We used ClickBench on March 3rd to evaluate the performance of Databend in comparison to other OLAP databases. ClickBench utilizes the HITS dataset from a production environment to measure database performance. The benchmark comprises 50 databases and assesses the data import time and 43 other queries. The total ranking of a database is determined by its overall performance across all testing scenarios.
Databend Ranked High
To demonstrate the real performance of Databend, we did not make any special optimizations for the testing scenarios. We used all default configurations without any parameter tuning, did not partition the data based on a specific column during the import and table creation, and did not cache the original data or query results, only caching metadata and indexes.
We submitted tests for the three most common types of Amazon EC2 instances:
- c6a.metal, 500GB gp2 (192 cores)
- c6a.4xlarge, 500GB gp2 (16 cores)
- c5.4xlarge, 500GB gp2 (16 cores)
We got good results. Databend's data load performance ranked first for all the three instance types.
Databend also performed exceptionally in hot run queries:
What Made it Happen
Thanks to the new expression system in Databend, all operators have been implemented with vectorization, and all operators have domain-based value inference capabilities. Based on this, we can apply a powerful constant folding framework to perform multi-level data pruning, as well as skip unnecessary data blocks as much as possible.
In addition, the scheduling ability of the pipeline and the functionality of the aggregation operator have been further strengthened, allowing for efficient scheduling of CPU and IO resources, thereby achieving optimal performance.
The gap between the top three in the ClickBench list is not significant. Therefore, even in scenarios where it is not particularly good at, combining high-performance computing power, Databend can also achieve good advantages. Since Databend uses default configurations and disables DataCache, the comparison has little significance in cold run scenarios. We can also optimize the table creation statement (e.g., import partition by UserID, optimize
Q17 and other scenarios that aggregate by UserId) or add some parameter tuning to further improve performance.

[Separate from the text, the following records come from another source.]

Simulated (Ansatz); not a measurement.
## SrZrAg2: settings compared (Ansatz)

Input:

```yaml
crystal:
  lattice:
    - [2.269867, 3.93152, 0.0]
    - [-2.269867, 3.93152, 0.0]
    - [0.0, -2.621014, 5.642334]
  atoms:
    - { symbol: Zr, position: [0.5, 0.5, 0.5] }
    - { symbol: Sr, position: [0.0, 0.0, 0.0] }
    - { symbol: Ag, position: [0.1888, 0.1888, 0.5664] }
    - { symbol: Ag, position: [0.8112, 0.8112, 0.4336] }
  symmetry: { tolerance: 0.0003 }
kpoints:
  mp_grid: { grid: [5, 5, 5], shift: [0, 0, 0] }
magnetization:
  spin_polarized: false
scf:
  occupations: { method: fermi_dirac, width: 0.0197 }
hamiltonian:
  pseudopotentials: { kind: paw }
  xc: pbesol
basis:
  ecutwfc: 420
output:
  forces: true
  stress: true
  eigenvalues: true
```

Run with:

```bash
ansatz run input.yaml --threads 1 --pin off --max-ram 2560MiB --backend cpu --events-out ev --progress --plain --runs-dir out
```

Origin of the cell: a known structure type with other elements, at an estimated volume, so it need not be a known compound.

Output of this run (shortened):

Databend's ultimate goal is to provide users with ultimate performance and easy-to-use product experience in common scenarios. Benchmarking is mainly to provide us with a way to measure performance and improve product quality. ClickBench testing is very representative, so we have integrated ClickBench into the performance testing CI of various versions and PRs, making it easy for developers to observe performance degradation and improvement and optimize product development.